Last month, British Networking author, coach and consultant, Edward Ludbrook, informed us about the new trend in Europe towards competence-based training. Well, we asked him, what about those of us who haven't yet broken into the European market? How do we get started? He answered by offering the following tips for how to get a group started in his neck of the woods. -- Stacey Humphrey & Gale Fue
Keep it simple: First, you need a really good information packet. Europeans are impressed when the numbers speak for themselves and the integrity of the company is clear. A good information packet may include a high-gloss corporate opportunity brochure, plus information regarding the company's overall philosophy, the distributors, the compensation plan and the products.
Also include anything that will add credibility, such as newspaper articles or magazine clippings-- preferably from the well-known newspapers of the area. Europeans are not as familiar with US publications like the Wall Street Journal or New York Times.
Audio cassettes work best: If you insist on using videos, be sure to send them in PAL format, not VHS.
Let's use the UK as an example. If you're going to produce your own audio tape, take it seriously. The fact that you have a successful leader explaining the opportunity is all well and good in the US, but an American accent might cause the British to doubt the applicability of your program to the UK. If possible, use an British voice-over, and have a local person introduce or interview the leader. Your audio cassette should contain all of the basic information, including what sort of strategic plan the company has.
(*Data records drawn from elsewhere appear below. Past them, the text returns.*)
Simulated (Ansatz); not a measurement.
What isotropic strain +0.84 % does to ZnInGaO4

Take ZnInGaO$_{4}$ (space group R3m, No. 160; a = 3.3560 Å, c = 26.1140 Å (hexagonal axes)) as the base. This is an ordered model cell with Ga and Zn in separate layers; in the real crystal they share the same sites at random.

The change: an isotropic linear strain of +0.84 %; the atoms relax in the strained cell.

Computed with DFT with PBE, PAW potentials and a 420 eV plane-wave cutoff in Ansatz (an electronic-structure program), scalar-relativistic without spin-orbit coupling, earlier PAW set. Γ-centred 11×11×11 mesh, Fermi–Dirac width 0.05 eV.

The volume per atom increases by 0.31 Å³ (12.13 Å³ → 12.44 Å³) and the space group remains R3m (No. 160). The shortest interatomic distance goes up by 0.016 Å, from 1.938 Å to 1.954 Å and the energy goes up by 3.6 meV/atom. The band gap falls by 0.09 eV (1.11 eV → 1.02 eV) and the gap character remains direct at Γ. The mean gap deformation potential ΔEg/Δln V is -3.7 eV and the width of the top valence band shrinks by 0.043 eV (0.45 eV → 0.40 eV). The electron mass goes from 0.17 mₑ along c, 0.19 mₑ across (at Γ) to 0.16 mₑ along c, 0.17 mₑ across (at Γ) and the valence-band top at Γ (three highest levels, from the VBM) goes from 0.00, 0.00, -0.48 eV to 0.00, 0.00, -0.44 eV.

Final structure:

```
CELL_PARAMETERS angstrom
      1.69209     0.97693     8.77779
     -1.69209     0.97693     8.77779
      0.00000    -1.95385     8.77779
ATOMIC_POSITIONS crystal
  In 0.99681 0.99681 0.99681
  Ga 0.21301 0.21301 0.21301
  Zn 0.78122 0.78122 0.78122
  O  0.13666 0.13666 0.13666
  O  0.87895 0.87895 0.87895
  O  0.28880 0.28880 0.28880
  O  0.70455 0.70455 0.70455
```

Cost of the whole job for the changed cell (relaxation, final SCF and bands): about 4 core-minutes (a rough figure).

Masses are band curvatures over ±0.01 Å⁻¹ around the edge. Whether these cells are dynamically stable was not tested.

It's especially valuable to mention what kind of support will be available. A constant European concern is that Americans will come over, get something started, then leave. Therefore, it's paramount to convey that there will be a support structure, and show how that support will work. Also, communicate that you understand the structure is going to change, since European culture is different. Europeans appreciate that you are culturally aware and understand the differences.
Start talking: Talk to everyone to find out who they know in a targeted country. You'll be surprised at how many people you'll find. Use a simple opener, such as, "Hey, John, our company is expanding, and there is going to be a tremendous opportunity in Europe. Do you have any friends or family who would like to be among the first people involved or might be interested?"
Advertise: As far as prospecting people in the UK, and indeed in most of Europe, you will not find as many opportunity newspapers and magazines as in America. A number of newspapers, however, do in fact carry opportunity advertisements. One such paper is the British Sunday Times, the most popular broad sheet newspaper.
Schedule appointments: An important tip is to find out who in your upline is going to help spearhead the expansion. Then find out their schedule. Book appointments with your contacts so that they can talk to your upline face to face, and one on one.
Mentoring is crucial: One-page coaching sheets are useful for monitoring how well new Networkers are learning the program. Communicate with them regularly, by fax or email, and let them know it is your job to find out how they're doing and support them in any way possible.
Go down the list, point by point. Check off the areas that have been covered, and focus your conversation on those areas which seem unclear. Too many people waste time with polite conversation like, "Hi, how are you?" and don't spend enough time with the conversation, "How can I help you?"
As Network Marketers take the world by storm, a keen insight into the cultural and business differences can make the difference between large international organizations and a lot of wasted fax paper. Tea, anyone?